Life and Death in Outer Space

by Jonathan Wallace

The explosion of the Columbia last February was mourned by a chorus of voices saying that human space exploration is useless, expensive, fatal, an invitation to meaningless tragedy. Some think that there is nothing to be done or found in space. Others say that there is nothing which cannot be done or found by robots and satellites, that there is no reason to risk people in space.

I disagree. As I have said before, the human venture into space is a deeply creative and psychological endeavor; it is an early exploration, the mad wandering of a Balboa, not the late stage rational engineering of a Union Pacific railroad. When you ask why we will go to the planets (and later the stars, if we can), you are using language to question a human urge deeper than language. You might as well ask why humankind, born in Africa, wandered as far as the frozen and inhospitable lands near the North Pole. The only answer is, because that's what we critters do.

I would like to see it happen because I would have loved to go there myself. I think now that I will never have the chance, because it will not happen in my lifetime. My second thought, when the Challenger blew up in 1986, was that the death of the Schoolteacher in Space, Christa McAuliffe, would postpone the carriage of non-crew civilians for just enough years that I would miss it. I mourned that loss almost as much as that of the Challenger crew.

Even if I can never go, I would like to live and die still believing that we will go. I am not ignorant that this opens a can of worms. I suppose (subject for a good alternative history science fiction story) that if the technology had existed in the 1400's, there would have been voices saying that it was too dangerous to send men and women to the "new world", lets send automatons instead. Our arrival here was a deeply confused and violent story of endurance, heroism and mass murder, and our travel anywhere else, if we encounter life there, is likely to be just the same. I hardly dare to hope we will soon reach the level where we can travel without killing. In the short run, I take solace in the fact that there does not seem to be life anywhere where it is now physically possible for us to go; we will be drawing on tabulas rasas.

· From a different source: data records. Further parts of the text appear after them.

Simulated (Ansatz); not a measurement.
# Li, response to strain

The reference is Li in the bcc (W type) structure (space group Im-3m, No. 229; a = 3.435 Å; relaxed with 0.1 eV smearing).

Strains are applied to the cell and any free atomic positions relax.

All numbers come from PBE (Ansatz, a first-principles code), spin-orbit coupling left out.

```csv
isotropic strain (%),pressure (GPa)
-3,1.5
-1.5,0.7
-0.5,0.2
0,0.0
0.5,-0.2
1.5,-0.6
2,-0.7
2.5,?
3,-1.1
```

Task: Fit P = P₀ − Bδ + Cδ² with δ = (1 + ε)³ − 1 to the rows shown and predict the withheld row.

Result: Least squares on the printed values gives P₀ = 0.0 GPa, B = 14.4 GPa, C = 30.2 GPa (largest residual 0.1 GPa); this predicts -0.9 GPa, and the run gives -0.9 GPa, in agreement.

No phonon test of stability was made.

Our problems here mean that we will best guarantee our own survival if we are not all on this planet, if there are little self-sustaining pockets of humanity elsewhere.

Behind the chorus of loud voices shouting that space doesn't make sense, you can hear some poignant thoughts murmured: that we are very frail and that it is too far to go, that every drop of human blood is precious and that we are poor and no longer have the resources to build new shuttles as the old ones die.

I hardly know what to make of this. It seems to me that if we want to live in outer space, we have to be prepared to die there. There are many millions of us who have decided to continue living in New York City despite September 11, despite the latest airplane crash or ferry disaster. If we are to go to space we will have to endure worse disasters still, and many of them, and yet just keep going, in greater and greater numbers until we blot out our losses. The disappearance of the entire Roanoke Colony in 1587 didn't dissuade others from coming to the American continent.

However, before I get too sanguine about the deaths of the astronauts, its important to focus also on the fact that they were killed by a culture of willful stupidity at NASA. While we must come to accept death as the price of exploration, that does not demand that we accept negligence and unnecessary losses. When Apollo Thirteen began to fail, masses of brilliant scientists on the ground were brainstorming with the crew to invent solutions to return the capsule to Earth. And succeeded in doing so. When the pictures at the Columbia's take-off indicated that a piece of foam or ice from the booster had hit the shuttle, the controlling minds at NASA refused to think about it, or to let anyone else do so, even cancelling requests made by subordinates for military photographs that would show any damage to the shuttle in greater detail. The statement afterwards that there was nothing we could have done even if we knew, is neither an excuse or even an explanation. It borders on criminal.

I relate the culture of vanity, of willful indifference to truth, to that of risk aversion and willful frailty.

In my childhood, I believed that this country was strong and invincible. In retrospect, I think the adrenaline rush produced by victory in World War II lasted well into the Vietnam years. I studied the history of the world war and concluded that victory was not based on strategy or military intelligence; it went to the country which in the end had the greater financial resources, manufacturing capacity and population, the country which could lose the most people and machines and still continue. Our successful race to get to the moon by 1969 confirmed that we could accomplish anything we decided to do.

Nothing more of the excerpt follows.